The future of Level 3 communications is at stake this year, as its business vision — building a next-generation network to reap high wholesale revenue — undergoes trial by fire.
After spending more than $10 billion, the company is coming under increasing pressure to cut a large deal with at least one "anchor tenant" on its network, with mega-Bell Verizon Communications the most likely choice, observers say.
Jim Crowe, Level 3s CEO, has advised Wall Street that the company will more than double its revenue in 2001, to $2.5 billion, with gross margins of 50 percent, in spite of the gloom and doom surrounding telecom sector spending. If Level 3 fails, its credibility with investors is likely to be shot, the company demoralized and management victimized. In 2000, Level 3 reported revenue of $1.19 billion on a loss of $1.46 billion.
In an interview last week, Crowe was bullish on his companys prospects. "For three years we have been saying that we believed that we were going to see business much more horizontally focused. We didnt think it made a lot of sense for companies to be a lot of things for everybody," Crowe said. "We know that quite a number of the companies who have business services, residential services and wireless services are now thinking of outsourcing some part or all of their network, and thats just evidence that what we have been positioning for for three years is taking place."
The feeling around Level 3s Broomfield, Colo., headquarters is that this is the pivotal year for the company, as it delivers on its core beliefs: a business philosophy that high-margin wholesale sales are possible; faith in achieving competitive advantage through superior technology; and an ability to work with other carriers by convincing them that buying services on Level 3s network is cheaper than maintaining their own network.
"Understand this: This is a critical year for Level 3. This is the year when they really transition from being a construction company into being an operating company," said William Klein, a financial analyst at Wasserstein Perella Securities who has a buy rating on the stock.
Since Level 3 doesnt sell its services directly to businesses, its main focus this year is on signing up carriers as customers. The company promised investors that, with a combination of its provisioning tools and advances in fiber technology, it can earn an unheard-of 50 percent margin selling wholesale data, voice and colocation services.
Now that Level 3 believes it has the technology and network in place to be a networking equivalent of Intel, all it needs to do is to find a partner that would ensure bandwidth sales — its equivalent of Microsoft.

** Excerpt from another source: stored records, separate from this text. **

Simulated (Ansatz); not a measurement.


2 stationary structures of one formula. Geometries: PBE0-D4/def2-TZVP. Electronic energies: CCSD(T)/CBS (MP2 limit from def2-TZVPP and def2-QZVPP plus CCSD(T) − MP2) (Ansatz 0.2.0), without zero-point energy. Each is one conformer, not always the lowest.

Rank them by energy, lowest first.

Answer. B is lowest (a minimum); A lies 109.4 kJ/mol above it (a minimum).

Observers following Level 3s progress believe that it is most likely to try find a premier partner, or an "anchor tenant," among cash-rich regional Bells. Analysts fingers point to Verizon.
"If they are talking to any Bells, it is not likely to be SBC [Communications], since they are using Williams [Communications], and not likely to be Qwest [Communications International]. BellSouth has a potential conflict because of their ownership of Qwest stock. Verizon is clearly the one with a question mark, because they need to get some sort of bandwidth relationship going and Level 3 would be perfect for them," said Vik Grover, a financial analyst at Kaufman Bros.
Crowe didnt deny that the regional Bell option was interesting. "I think there is a big opportunity for any company that wants to focus on their end-user customers — and the [Bells] are in this category — with an opportunity to improve their services and lower their costs by working with companies like Level 3," he said.
Asked about such a possibility, Verizon spokesman Mark Marchand said: "It is not our policy to comment on any deals before they are announced."